Metropolitan Diary


From today’s “Metropolitan Diary” in the NY Times…

Dear Diary:

After picking up my wife’s dry cleaning, I boarded a crowded but not crammed N train at 57th Street to join the evening rush hour. To keep my wife’s sweaters above the fray, I held them aloft in the same hand I used to grip the train’s center pole.

We left the station and the car was quiet until a large, dreadlocked man in the seat nearest to me said to his similarly styled friend in a lilting Jamaican accent, “You, my friend, are soft and cuddly as a kitten.”

To which the man replied, “No, it is you who are soft and cuddly as a kitten.”

This being New York, no one stared or turned their heads even as this repartee repeated itself. Back and forth they went, each kindly demurring to the other. “No, no, you are the softest and cuddliest kitten I know.”

Looking for a place to train my eye, I stared at the dry cleaning I was holding aloft, and saw that the plastic bag covering my wife’s sweaters bore a picture of a small cat playing with a ball of yarn, beneath which read the words, “Prepared just for you, soft and cuddly as a kitten.”

I turned to the two men, who were smiling back at me.

“Ha, ha, we got you, man!” They clapped their hands and then, along with most of the folks in our car, burst into laughter.

Paul Gordon

From this week’s edition of Octagenarian Ladies Who Say “Isn’t New York Wonderful”…I mean, the NY Times’ “Metropolitan Diary.”

Dear Diary:

It’s 7:45 a.m. on a hot, sultry July morning. I’m standing on the platform at the Larchmont station waiting for the train to Grand Central.

I notice a girl about 17 or 18 years old wearing a sundress with a bright floral print. She looks out of place in a scene that is populated by grim-looking commuters, thumbs already moving in vigorous unison on their BlackBerries.

She’s talking to a boy of a similar age, who is wearing an ill-fitting suit. I imagine she has just finished high school and is working a summer job in the city.
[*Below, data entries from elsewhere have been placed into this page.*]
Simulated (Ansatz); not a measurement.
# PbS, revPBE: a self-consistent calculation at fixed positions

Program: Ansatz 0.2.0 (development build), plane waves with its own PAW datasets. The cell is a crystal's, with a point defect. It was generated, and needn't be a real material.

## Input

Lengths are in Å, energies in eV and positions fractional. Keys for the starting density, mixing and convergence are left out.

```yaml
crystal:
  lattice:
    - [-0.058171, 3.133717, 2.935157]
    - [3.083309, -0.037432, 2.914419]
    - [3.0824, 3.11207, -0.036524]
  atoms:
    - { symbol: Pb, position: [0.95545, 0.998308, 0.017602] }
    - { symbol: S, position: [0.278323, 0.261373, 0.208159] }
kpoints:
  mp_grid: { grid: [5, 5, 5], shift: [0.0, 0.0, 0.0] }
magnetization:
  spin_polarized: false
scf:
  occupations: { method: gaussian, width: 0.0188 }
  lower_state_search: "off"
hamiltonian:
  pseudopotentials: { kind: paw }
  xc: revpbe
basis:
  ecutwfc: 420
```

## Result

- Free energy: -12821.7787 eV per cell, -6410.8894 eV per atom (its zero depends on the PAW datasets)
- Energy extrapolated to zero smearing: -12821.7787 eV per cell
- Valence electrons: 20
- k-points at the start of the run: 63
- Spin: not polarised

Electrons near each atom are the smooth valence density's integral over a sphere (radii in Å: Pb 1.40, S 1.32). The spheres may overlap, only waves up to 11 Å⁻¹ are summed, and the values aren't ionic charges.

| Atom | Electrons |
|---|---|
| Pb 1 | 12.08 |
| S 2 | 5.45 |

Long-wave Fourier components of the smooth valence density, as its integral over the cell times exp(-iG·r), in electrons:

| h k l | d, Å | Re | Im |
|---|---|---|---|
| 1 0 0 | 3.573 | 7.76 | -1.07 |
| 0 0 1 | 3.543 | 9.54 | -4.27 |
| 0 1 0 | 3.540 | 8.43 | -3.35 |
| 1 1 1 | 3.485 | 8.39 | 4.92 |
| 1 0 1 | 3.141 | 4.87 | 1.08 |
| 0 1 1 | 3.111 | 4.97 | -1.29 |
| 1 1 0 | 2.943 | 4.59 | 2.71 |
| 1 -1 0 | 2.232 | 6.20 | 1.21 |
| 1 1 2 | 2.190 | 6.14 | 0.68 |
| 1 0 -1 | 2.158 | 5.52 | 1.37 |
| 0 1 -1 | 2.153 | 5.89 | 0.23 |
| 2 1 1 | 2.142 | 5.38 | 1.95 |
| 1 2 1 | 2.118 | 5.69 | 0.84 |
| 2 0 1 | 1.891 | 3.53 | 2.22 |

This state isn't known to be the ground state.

As the train enters the station I catch the tail end of her conversation with the boy:

“Do people really do this for their whole lives?”

John Hull

raton.jpg

From today’s edition of “Nonagenarians Saying “Isn’t New York Just the Most Wonderful Place?”…I mean, the NY Times Metropolitan Diary:

Dear Diary:

Returning home from the East Village on a Saturday night last month, my friend and I boarded the L train at First Avenue. Just after we sat down, the entire packed car started screaming, and a wave of people, beginning at the opposite end of the train, began frantically running toward my end of the train and out the door.

Instinctively knowing exactly what would cause such a reaction in a group of late-night New Yorkers, I ran out of the closest door to safety.

Seconds later, following in my path, a rat ran out of the train and down the platform, but not before bumping into my friend’s leg. Despite my longstanding rat phobia, I must admit that amid a large group of screaming, running people, the rat looked pretty small and harmless.

We reboarded the train, all anxiously awaiting the closing of the doors, and as the train pulled out of the station, the car was abuzz with laughter, excitement and the recounting of this most recent New York tale.